-
Notifications
You must be signed in to change notification settings - Fork 1.3k
KVM HA: VM remains Running after virsh destroy; PowerReportMissing schedules HA but KVMInvestigator reports alive=true and restart is cancelled #12920
Description
problem
ISSUE TYPE
- Bug Report
COMPONENT NAME
KVM, Orchestration, HA
CLOUDSTACK VERSION
4.22.x
CONFIGURATION
- KVM hypervisor
- Shared primary storage on NFS
- HA-enabled user VM
- sync.interval = 60
- no ha.tag configured
- tested with an HA-enabled VM deployed on a healthy KVM host
- multiple management servers in the zone/cluster
OS / ENVIRONMENT
- CloudStack management servers on Ubuntu 24.04
- MySQL 8
- KVM hosts on Linux/libvirt
- Primary storage: NFS
SUMMARY
On CloudStack 4.22.x, if a KVM VM is stopped unexpectedly on the hypervisor using virsh destroy, CloudStack detects PowerReportMissing, waits for the grace period, and schedules HA restart work. However, the HA worker then fails to restart the VM because KVMInvestigator reports the VM as alive (alive? true) while the host is still up.
As a result:
- the VM remains in
Runningstate in CloudStack/UI - the VM is not transitioned to
Stopped - HA does not restart it
- the same HA scheduling/investigation loop repeats on subsequent sync cycles
This appears related to #10406 / #10407, which were intended to fix cases where VMs were not moving to Stopped when PowerReportMissing is processed.
EXPECTED RESULTS
After the grace period passes, CloudStack should process PowerReportMissing, transition the VM to Stopped, and, because HA is enabled, restart the VM automatically.

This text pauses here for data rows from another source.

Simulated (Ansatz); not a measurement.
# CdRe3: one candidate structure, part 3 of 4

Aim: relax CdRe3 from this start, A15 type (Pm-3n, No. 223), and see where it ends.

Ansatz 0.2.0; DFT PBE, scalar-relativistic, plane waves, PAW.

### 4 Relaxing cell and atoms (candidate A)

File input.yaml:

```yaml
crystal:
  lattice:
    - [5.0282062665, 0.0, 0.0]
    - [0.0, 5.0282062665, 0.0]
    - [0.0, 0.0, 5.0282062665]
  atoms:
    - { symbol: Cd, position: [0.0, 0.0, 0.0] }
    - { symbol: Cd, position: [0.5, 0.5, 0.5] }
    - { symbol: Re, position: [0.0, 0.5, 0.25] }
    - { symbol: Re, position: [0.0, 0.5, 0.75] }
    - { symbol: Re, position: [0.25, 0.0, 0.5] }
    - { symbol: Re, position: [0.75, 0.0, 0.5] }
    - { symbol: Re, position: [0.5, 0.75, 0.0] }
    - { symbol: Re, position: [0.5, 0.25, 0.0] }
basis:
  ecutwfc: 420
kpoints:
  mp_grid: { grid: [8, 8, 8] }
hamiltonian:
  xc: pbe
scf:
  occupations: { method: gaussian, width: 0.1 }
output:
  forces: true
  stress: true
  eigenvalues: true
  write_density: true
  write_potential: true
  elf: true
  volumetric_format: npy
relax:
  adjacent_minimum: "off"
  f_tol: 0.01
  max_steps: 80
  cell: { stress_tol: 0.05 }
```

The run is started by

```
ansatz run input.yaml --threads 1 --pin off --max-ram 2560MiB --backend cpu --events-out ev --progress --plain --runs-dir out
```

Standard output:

Expected behavior for this test case:
virsh destroy <domain>removes the libvirt domain.- CloudStack detects the VM as missing.
- After the graceful period expires, CloudStack updates the VM power report to
PowerReportMissing. - CloudStack transitions the VM state from
RunningtoStopped. - HA schedules a restart for the VM.
- The VM is restarted automatically on an eligible host.
- The CloudStack UI/API reflects the VM state correctly and does not continue to show the VM as
Running.
ACTUAL RESULTS
CloudStack detects the VM as missing and the graceful period is working correctly:
2026-03-31 02:28:43,791 DEBUG ... Detected missing VM. host: 6, vm id: 91(...), power state: PowerReportMissing, last state update: 2026-03-31T02:27:43+0000
2026-03-31 02:28:43,791 DEBUG ... vm id: 91 - time since last state update(60791 ms) has not passed graceful period yet
2026-03-31 02:29:43,722 DEBUG ... Detected missing VM. host: 6, vm id: 91(...), power state: PowerReportMissing, last state update: 2026-03-31T02:27:43+0000
2026-03-31 02:29:43,722 DEBUG ... vm id: 91 - time since last state update(120722 ms) has passed graceful period
After the graceful period passes, CloudStack updates the VM power report and schedules HA restart work:
2026-03-31 02:29:43,742 DEBUG ... VM state report is updated. Host {...}, VM instance {"id":91,"instanceName":"i-2-91-VM","state":"Running"...}, power state: PowerReportMissing
2026-03-31 02:29:43,775 INFO ... Detected out-of-band stop of a HA enabled VM ... will schedule restart.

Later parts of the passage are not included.